The new book is set to release in September 2019.
Women dressed in "Handmaids Tale" costumes attend a rally for reproductive rights.
Women dressed in "Handmaids Tale" costumes attend a rally for reproductive rights. Image via Shutterstock

Margaret Atwood, venerated author of The Handmaid’s Tale, announced Wednesday that she will be publishing a sequel to her dystopian masterpiece in September 2019.

“Yes indeed to those who asked: I’m writing a sequel to The #HandmaidsTale,” she tweeted on Wednesday. “#TheTestaments is set 15 years after Offred’s final scene and is narrated by three female characters.”

In the short promo video included in the tweet, Atwood hints at the inspiration behind the new book: Beyond Gilead, the fictional town where the first novel is set, The Testaments draws from the real world we’re living in.

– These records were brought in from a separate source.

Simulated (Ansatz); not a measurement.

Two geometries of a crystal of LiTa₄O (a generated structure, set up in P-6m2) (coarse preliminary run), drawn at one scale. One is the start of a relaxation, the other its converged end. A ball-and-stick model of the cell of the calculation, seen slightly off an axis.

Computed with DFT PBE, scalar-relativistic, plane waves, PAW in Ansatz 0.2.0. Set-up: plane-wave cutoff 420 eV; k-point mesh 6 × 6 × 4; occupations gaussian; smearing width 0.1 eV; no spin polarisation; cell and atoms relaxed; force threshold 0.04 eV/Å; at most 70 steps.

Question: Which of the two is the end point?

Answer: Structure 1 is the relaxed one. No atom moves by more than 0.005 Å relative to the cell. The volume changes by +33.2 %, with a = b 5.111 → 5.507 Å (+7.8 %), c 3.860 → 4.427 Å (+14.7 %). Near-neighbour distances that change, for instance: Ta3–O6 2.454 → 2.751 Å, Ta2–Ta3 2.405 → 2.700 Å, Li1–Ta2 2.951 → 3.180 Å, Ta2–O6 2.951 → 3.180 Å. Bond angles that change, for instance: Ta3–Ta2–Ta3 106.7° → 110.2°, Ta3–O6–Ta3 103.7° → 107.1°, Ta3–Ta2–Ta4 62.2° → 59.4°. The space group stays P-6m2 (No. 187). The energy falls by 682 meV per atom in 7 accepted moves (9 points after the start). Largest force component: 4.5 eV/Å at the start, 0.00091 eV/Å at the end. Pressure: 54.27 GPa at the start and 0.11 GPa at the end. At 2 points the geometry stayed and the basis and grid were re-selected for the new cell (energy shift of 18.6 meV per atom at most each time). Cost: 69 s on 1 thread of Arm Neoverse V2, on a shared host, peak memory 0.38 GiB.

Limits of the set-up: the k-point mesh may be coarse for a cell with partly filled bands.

“Everything you’ve ever asked me about Gilead and its inner workings is the inspiration for this book. Well almost everything,” she wrote. “The other inspiration is the world we’ve been living it.”

The first book is one of science fiction’s masterworks, and got a boost thanks both to a Hulu series and the fact that Atwood’s prescient foretelling of a world where the patriarchy slowly erodes every liberty for people who aren’t white men seems to be happening all around us. where the rights of women and minorities are chucked backward centuries. The book and its characters have become a symbol of people standing up for women’s rights, especially, as protesters around the world dressed up as red-clad handmaids to march for abortion rights.

As the show’s television adaptation director Reed Morano told Motherboard, many of the scenes in the recent news have come uncannily close to Atwood’s depiction of the future: “Instead of being made by intelligent people of both genders, these choices are being made by one gender. That is an image from Gilead. A bunch of white males in a room, signing a bill about reproductive rights. Get the fuck out of here.”

In a time when our reality is almost too dystopian for fiction writers to keep up, it will be interesting to see how Atwood handles our current cultural and political mayhem.